Rage, rage against the dying of the light: it's time to rethink mandatory retirement for partners

Law firms need a more positive and inclusive culture for older partners, write Clare Murray, Pooja Dasgupta and Andrew Pavlovic

We are all getting old. In the UK especially so, due to declining fertility rates and people living longer. But are law firm demographics keeping up? There has been a concerted push for diversity and inclusion in gender, ethnicity and other underrepresented groups across the professional services sector, but have we done enough to include older workers and partners – so that we, and our clients, can see the full breadth of modern society reflected in our profession? 
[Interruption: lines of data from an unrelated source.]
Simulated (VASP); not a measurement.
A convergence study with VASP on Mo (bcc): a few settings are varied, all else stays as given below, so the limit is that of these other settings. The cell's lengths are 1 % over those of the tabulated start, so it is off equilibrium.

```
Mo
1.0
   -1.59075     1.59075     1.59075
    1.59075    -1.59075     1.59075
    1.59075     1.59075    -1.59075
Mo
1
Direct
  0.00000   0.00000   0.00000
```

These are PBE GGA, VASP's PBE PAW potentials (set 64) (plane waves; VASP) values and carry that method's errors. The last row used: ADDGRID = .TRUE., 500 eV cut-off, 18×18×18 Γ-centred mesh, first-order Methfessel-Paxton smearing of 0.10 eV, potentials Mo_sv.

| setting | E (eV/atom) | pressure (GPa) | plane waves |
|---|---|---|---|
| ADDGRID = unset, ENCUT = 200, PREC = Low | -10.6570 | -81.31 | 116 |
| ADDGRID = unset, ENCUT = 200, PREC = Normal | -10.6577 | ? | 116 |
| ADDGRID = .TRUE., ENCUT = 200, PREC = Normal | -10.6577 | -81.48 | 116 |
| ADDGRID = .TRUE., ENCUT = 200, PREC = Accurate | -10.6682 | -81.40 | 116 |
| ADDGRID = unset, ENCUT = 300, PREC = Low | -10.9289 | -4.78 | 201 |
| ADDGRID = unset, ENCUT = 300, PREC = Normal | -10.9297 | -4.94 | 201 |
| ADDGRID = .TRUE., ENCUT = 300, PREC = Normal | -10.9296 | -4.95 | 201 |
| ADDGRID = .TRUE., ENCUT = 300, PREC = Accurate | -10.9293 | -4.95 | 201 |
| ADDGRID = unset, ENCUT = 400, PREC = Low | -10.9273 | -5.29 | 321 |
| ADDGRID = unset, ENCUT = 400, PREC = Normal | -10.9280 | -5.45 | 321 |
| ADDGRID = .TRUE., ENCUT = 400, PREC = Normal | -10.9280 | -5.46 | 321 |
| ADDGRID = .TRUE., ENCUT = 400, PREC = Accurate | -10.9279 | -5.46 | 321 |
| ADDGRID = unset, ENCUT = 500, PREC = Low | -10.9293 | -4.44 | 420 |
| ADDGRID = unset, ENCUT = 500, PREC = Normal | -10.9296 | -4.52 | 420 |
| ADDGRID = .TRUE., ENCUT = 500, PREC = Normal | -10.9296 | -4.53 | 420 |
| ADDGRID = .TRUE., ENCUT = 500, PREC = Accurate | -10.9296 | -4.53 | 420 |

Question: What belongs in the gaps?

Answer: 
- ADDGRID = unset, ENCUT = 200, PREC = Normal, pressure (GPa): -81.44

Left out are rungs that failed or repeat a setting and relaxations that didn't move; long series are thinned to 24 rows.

The pressure on older law firm partners is higher than ever before. They have borne the brunt of the multiple waves of severe economic disruption and uncertainty over recent decades, with direct impact on their ability to plan for retirement. With extended periods of caring and financial responsibility both for children and ageing parents, and the rising costs of living, older partners now face more challenges than arguably any of their post-war predecessors. 

We are seeing partners scrutinising the fairness of the mandatory retirement age (MRA) for partners in their firm’s LLP Agreement, primarily because they feel it no longer reflects their personal and professional responsibilities and aspirations, or those of their generation. Some partners challenge the MRA and reach some form of compromise with their firm; others transition to de-equitised or consultant status, or a portfolio career. 

An increasing number of older partners are moving to firms who have either dispensed with an MRA or, in the case of US firms in London, never had one in the first place. These experienced, older partners (and their long-standing client and referrer relationships and market profile) can be an incredible catch for those acquiring firms and provide a brilliant learning and development opportunity for their up and coming generations. The move can also be a rejuvenating and rewarding experience for those partners, especially if it is to a firm with a more flexible partner remuneration structure which can accommodate overperformers of any age. Win-win, surely?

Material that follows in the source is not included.